If we have $N$ samples of some function of time $x_t$ we can get an estimate of the strength of oscillations of frequency f present in the signal x by evaluating the sum,

$$ \large{ \hat{a}_{f} = \frac{1}{N} \sum_{t=1}^{N} x_t~e^{-i 2 \pi tf} } $$

Normally it would be a terrible idea to actually implement a Fourier transform directly in terms of this sum since it is wildly inefficient relative to the more commonly used fast Fourier transform.

However this sum formulation has a very nice side effect in that we can keep it incrementally updated. We simply subtract off the term for $x_t$ which slides out of our window and add the term for the newest value in. Nothing could be simpler, lets see how this performs.

We will be testing a few different streaming spectrum analyzers so it will be helpful to have a function which feeds the analyzer data from our data stream and periodically captures the current state of the estimated spectrum. This is very analogous to the STFT function above and we will make it match the stft response signature with a (frequency, time, spectra) tuple so that we can treat the STFT and the streaming analyzers interchageably.

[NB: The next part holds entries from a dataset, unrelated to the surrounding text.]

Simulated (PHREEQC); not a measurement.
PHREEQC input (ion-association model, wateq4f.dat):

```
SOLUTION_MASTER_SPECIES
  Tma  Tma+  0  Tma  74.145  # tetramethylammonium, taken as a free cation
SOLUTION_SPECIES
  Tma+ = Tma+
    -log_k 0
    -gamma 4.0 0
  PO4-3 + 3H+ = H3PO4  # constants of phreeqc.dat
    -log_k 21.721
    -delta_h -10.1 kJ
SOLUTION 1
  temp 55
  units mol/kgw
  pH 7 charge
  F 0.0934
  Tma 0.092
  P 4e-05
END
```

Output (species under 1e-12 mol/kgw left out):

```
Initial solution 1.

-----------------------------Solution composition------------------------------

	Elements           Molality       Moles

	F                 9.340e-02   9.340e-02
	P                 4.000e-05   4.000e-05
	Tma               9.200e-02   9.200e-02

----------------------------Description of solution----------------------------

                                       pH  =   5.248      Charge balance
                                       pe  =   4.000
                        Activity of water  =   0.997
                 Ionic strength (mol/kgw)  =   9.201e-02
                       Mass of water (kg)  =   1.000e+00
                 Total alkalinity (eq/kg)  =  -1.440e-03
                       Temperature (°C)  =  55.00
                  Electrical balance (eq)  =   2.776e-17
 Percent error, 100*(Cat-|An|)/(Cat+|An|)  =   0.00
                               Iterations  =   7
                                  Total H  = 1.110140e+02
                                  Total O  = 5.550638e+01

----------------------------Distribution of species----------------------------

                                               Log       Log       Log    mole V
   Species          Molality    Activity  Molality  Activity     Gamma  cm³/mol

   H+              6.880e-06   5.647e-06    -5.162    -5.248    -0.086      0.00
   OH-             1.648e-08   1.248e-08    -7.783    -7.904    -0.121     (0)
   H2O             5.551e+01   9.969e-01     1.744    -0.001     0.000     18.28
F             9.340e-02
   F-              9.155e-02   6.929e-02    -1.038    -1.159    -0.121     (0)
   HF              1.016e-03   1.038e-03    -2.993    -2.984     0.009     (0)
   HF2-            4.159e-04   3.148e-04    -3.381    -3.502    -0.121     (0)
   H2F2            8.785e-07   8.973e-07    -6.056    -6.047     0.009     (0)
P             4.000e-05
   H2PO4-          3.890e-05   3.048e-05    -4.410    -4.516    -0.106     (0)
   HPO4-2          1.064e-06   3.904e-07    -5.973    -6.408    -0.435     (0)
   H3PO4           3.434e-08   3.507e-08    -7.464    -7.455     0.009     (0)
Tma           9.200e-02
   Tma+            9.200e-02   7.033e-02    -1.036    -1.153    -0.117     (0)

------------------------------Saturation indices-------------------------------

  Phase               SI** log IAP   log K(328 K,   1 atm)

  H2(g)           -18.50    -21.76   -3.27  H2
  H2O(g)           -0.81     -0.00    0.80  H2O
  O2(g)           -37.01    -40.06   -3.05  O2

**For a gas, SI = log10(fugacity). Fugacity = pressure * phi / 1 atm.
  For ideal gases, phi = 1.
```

The sliding FT is definitely picking up the general gist of the structure of our chirp with a swath of maximum magnitude coefficients which roughly follows the current chirp frequency. But what are all those little vertical spikes fanning out from the main frequency locus?

The culprit here is the fact that we haven't done anything to ensure that the data inside of the recent history looks like it could be cyclical. That is the job of the windowing function which we mentioned earlier. The windowing function is a function that smoothly goes to zero at the edges and is close to 1 in the middle. Multiplying this function into the data before taking the FFT in the standard STFT technique ensures that the data looks like a cyclical function with the end smoothly transitioning back onto the start of the data in the window.

When we carry out the FT over the small windows of the most recent history of points we aren't guaranteed that the first and last points in that history window will match in value. In fact we are practically guaranteed that the first and last values in that window will be very different from each other. Because the FT implicitly expects that the signal is an infinitely repeated version of what it sees within that time window this mismatch of the first and last points causes an apparent discontinuity and that can cause lots of trouble when interpreting a frequency spectrum.

We can manually override the nice default settings for the stft function by passing in an intentionally poor windowing function which doesn't go to zero at the edges in order to see how that affects the resultant running spectrum estimates.

The exact same spikes are present in the STFT. In fact these two representations should be identical to each other if we had made an effort to keep the associated data windows aligned with each other.

Caveat Emptor¶

I feel like I should point out that this sliding FT tecnhique presented here has been structured in a way that intentionally allows you to create FT analyzers which are poorly performing or which have less than intuitive behavior. Normally you would not give yourself the freedom to pick any set of frequencies to monitor. The set of monitored frequencies is sort of naturally automatically chosen by the length of the window being looked at. I have only allowed arbitrary sets of monitored frequencies and window lengths because we are headed towards other algorithms for which these choices are not as black and white.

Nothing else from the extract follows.